Northrop, Lockheed, or Boeing may be about to debut a radical new manufacturing technology.
The Senate Armed Services Air-Land Subcommittee will be holding a hearing next week on structure and modernization in the US Air Force. One of the issues sure to arise is the Air Force’s procurement plan for its long-planned Long-Range Strike Bomber (LRS-B). William LaPlante, assistant secretary for acquisition, last week told the House Armed Services Subcommittee on Seapower and Projection Forces that the service will “most likely” use a cost-plus approach, rather than a fixed-price agreement, when it awards a contract for the LRS-B sometime this summer. That’s intriguing; as Aaron Mehta observed last month, “the US Air Force’s single biggest research program is also its most mysterious.” But for several years, we’ve repeatedly heard two things: former Defense Secretary Robert Gates had set a price-cap of $550 million per aircraft, and the design of the aircraft would not require a great technological leap forward. Thus Congresswoman Jackie Speier of California thinks the cost-plus contracting strategy means that the Air Force isn’t serious about either promise. Is that a fair assessment?
Think about the plan for the LRS-B as a promise made in terms of three objective functions: cost, quality, and time. This is the better-faster-cheaper paradigm of weapons development; of those three, we generally expect to get at most two. Using only proven technologies might mean moderating the ultimate qualities of the final product—what the LRS-B could do in combat. But in moderating its goals, the USAF has hoped to control costs, and perhaps even deliver on a real timeline. Loren Thompson, who is consulting for the Boeing-Lockheed Martin team, thinks that the price-cap might stick at $550 million, though adjusted for inflation, and excluding RDT&E costs. And as the Wall Street Journal reported, LaPlante himself insisted to that House subcommittee that the cap was still firmly in place.
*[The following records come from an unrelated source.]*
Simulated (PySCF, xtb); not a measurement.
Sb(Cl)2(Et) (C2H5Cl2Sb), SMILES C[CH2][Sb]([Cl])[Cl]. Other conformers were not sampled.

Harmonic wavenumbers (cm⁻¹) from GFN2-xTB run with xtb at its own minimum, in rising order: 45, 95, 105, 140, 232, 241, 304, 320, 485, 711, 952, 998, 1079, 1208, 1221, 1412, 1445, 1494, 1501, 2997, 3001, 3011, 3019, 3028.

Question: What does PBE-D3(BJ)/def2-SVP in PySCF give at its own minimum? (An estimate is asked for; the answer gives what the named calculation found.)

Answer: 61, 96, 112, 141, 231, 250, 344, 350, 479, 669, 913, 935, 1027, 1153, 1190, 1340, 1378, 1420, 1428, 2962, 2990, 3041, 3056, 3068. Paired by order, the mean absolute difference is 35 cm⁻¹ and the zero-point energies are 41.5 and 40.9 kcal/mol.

So, price cap and mature technologies suggests fixed-price, no? Frankly, price cap or mature technologies would seem to say fixed-price. Until perhaps just now, the Obama Administration’s Defense Department had been keen on fixed-price contracts. The Air Force may have had some crazy contracting strategies in the past, but LaPlante is a smart guy, so there must be some method to the apparent madness. As he told the assembled congressmen, the decision came down to a single factor: certainty of final costs, or the expected ex post variance of the contractor’s actual costs from the ex ante estimate. A big overrun—presumably not foreseen with that price cap—could unreasonably threaten a contractor’s solvency.
Hmmm. LaPlante also said, citing some yet-unpublished research by the Institute for Defense Analyses, that the choice of fixed-priced or cost-plus in the contracting really hasn’t historically mattered to the size of the cost overrun. It’s really a matter of the specific incentives. If that seems a surprising finding, it’s because the specific incentives are sometimes lacking. As Yossi Spiegel wrote in his noted article “The Role of Debt in Procurement Contracts” (Journal of Economics and Management Strategy, Autumn 1996), if the government wants something badly enough, a fixed-price contract that goes awry won’t really be fixed-price. One of the famous cases is Lockheed’s fixed-priced development of the C-5A Galaxy. The company extracted a $500 million unilateral price increase from the Air Force Department by threatening bankruptcy—and program termination—if the check didn’t come through.
But that’s really not part of the price-capped plan. So let’s suppose that this time could be different, and that the winner could be held to such a price. Why might the government still choose cost-plus? LaPlante also noted that the windfall of a big under-run (those do occasionally happen) would leave money on the table, and annoy Congressmen and taxpayers alike. So how might that happen? Variable costs can generally be modeled as a function of three input factors: the labor, capital, and process technologies involved in the manufacturing. Often the uncertainty is assumed found in the fixed costs, and endemic to the challenge in developing the new product technologies that the military “requires”. But we can also have uncertain costs with relatively certain technologies—when the requirements themselves are uncertain, say in the amount of labor required. Thus are time-and-materials contracts frequently employed in professional services work.
Another possibility is uncertainty in the amount and type of capital required. Perhaps some possibility exists for a breakthrough in manufacturing processes. Does one of the bidding teams think that it can make these LRS-Bs with a gigantic 3D printer? Probably not, but there may be some alternative out there to the heretofore very costly autoclaving of laminated carbon fibers. Northrop Grumman’s investments in companies like Scaled Composites may provide a clue to what the underdog bidder is offering. And as mysterious as some of those Flying Doritos have been over Texas, we don’t really know what any of the big firms have been doing behind closed doors. So it’s just possible that LaPlante’s people have no idea what this will ultimately cost—just that they’re determined that it won’t be more than $550 million. In fiscal year 2010 terms, of course.
I offer just one more thought. Because it’s a bomber, perhaps this time the winning contractor will fit-check the bombs in the bomb bay before they move from prototype to production. We can hope.
James Hasík is a senior fellow in the Brent Scowcroft Center on International Security.